Campus Life

Art history and museum studies professor Dr. Devon Smither earns 2023 Excellence in Teaching Award

Known for being a risk-taker in the classroom, Dr. Devon Smither encourages her students to do the same. It has garnered her a reputation as an innovative and empowering educator as well as the University of Lethbridge’s 2023 Excellence in Teaching Award.

Smither is deeply committed to developing her teaching craft and creating learning environments that spark curiosity and enable critical confidence in her students, making her a leading figure on best practices in teaching at ULethbridge and beyond. Smither will be presented with the Excellence in Teaching Award at Spring 2023 Convocation Ceremony III, Friday, June 2, 2023, at 9:30 a.m. in the 1st Choice Savings Centre for Sport and Wellness.
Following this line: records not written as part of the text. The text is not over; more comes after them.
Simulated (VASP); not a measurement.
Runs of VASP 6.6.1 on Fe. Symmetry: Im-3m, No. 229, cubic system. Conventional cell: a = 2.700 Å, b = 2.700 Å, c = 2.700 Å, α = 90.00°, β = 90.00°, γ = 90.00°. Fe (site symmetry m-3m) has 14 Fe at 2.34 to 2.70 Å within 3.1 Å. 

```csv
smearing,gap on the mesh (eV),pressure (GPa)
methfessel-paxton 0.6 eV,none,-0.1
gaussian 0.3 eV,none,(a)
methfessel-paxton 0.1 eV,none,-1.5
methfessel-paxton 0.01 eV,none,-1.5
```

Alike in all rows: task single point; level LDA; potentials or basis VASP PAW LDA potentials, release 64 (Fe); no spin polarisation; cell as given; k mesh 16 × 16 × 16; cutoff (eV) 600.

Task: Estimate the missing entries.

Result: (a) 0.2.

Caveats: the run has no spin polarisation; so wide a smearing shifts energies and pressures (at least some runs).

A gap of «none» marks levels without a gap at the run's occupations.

Dr. Devon Smither is deeply committed to developing her teaching craft and creating learning environments that spark curiosity.

Dr. Devon Smither

Associate dean and an associate professor of art history and museum studies in the Faculty of Fine Arts, Smither has made a point of developing her craft of teaching, integrating diverse and critical perspectives in her courses and encouraging students to grow and excel in their studies.

Completing her undergraduate degree at the University of Alberta, Smither pursued her passion for art history during her master’s work at the University of British Columbia and while earning her doctorate at the University of Toronto.

At the heart of her teaching philosophy is a deep-seated desire to make complex curriculum material accessible, interesting and relevant to students’ everyday lives and future professional practices. With a drive to create innovative and engaging content in her courses, she strives to empower students with the tools they need to find success.

A nationally significant voice on best practices in teaching, Smither and a group of art historians created Open Art Histories (OAH) in 2019, a platform to support teaching excellence in the arts in Canada. Smither co-wrote the first Open Education Resource (OER) on Canadian and Indigenous art, CanadARThistories: Reimagining the Canadian Art Survey, broadening the history of art in Canada in relation to emerging conversations on decolonization, equity and inclusion and internationalization.

Always open to new concepts, Smither consistently seeks new ways to better her pedagogy. This past year, she implemented contract grading in her courses. A labour-based practice grounded in social justice, it emphasises a compassionate approach to equitable and fair grading and assesses students purely on the work they put into the class. Evaluations on the quality of assignments are separated from the calculation of the course grade, allowing students to be creative, try new concepts, make mistakes and learn from the process, rather than worry about grades in relation to the quality of their work. Smither has seen real success with this model, prompting many students to feel less anxiety in their studies and inspiring them to focus on learning in the classroom.

Smither works to provide opportunities for students to extend their learning outside of the classroom and develop relationships within their communities and beyond. Her mentorship and engagement with students are directly related to her passion for understanding art history and museum studies through a contemporary lens, one that is focused on the social, cultural and political impacts of art and curatorial practices.